Court Asks How to Measure Diversity in College Admissions Case
Chief Justice John G. Roberts Jr. asked a five-word question early in oral arguments Wednesday that summed up the quandary facing the Supreme Court in a major test of affirmative action in university admissions.
He did so after Bert Rein, the attorney for a white student denied admission to the University of Texas at Austin, described how a school could determine if it has achieved diversity in its student body. The school, although prohibited from using quotas, could measure whether diversity reached “a level of critical mass,” Rein said.

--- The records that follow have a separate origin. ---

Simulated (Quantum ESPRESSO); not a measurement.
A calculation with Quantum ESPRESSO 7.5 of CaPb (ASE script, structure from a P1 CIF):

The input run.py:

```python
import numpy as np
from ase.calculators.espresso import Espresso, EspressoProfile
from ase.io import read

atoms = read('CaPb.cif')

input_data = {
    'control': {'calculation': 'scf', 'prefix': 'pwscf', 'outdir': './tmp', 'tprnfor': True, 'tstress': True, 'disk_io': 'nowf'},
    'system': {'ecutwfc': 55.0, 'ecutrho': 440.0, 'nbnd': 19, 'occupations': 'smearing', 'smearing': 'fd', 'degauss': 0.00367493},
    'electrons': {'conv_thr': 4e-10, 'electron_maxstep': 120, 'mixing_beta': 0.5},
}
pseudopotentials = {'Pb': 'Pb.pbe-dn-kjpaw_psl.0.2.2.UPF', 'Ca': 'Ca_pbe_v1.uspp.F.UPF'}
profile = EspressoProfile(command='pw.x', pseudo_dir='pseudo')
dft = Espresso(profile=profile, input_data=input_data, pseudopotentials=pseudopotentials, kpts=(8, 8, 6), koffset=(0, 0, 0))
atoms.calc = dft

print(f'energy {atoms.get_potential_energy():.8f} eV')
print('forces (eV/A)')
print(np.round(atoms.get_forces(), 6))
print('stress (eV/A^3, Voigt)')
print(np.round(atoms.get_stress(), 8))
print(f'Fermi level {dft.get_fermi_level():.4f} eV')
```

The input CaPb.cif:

“How do you do that?” Roberts asked.
Rein acknowledged the dilemma. “It’s not easy to do, and it’s not our job to do it,” Rein said. “You, the university, if you want to use this forbidden tool, this odious classification, you’ve got to find a way to do it. You’ve got to be able to explain what your concrete objective is.”
Kennedy Seen as Key Vote
The justices are grappling with how colleges can improve diversity — and measure success without relying on quotas — in a case testing Texas’ use of race in undergraduate admissions decisions. Roberts’ questions illustrated how difficult the balance is for universities trying to improve diversity on campuses, but Justice Anthony M. Kennedy is expected to be the key vote in the outcome.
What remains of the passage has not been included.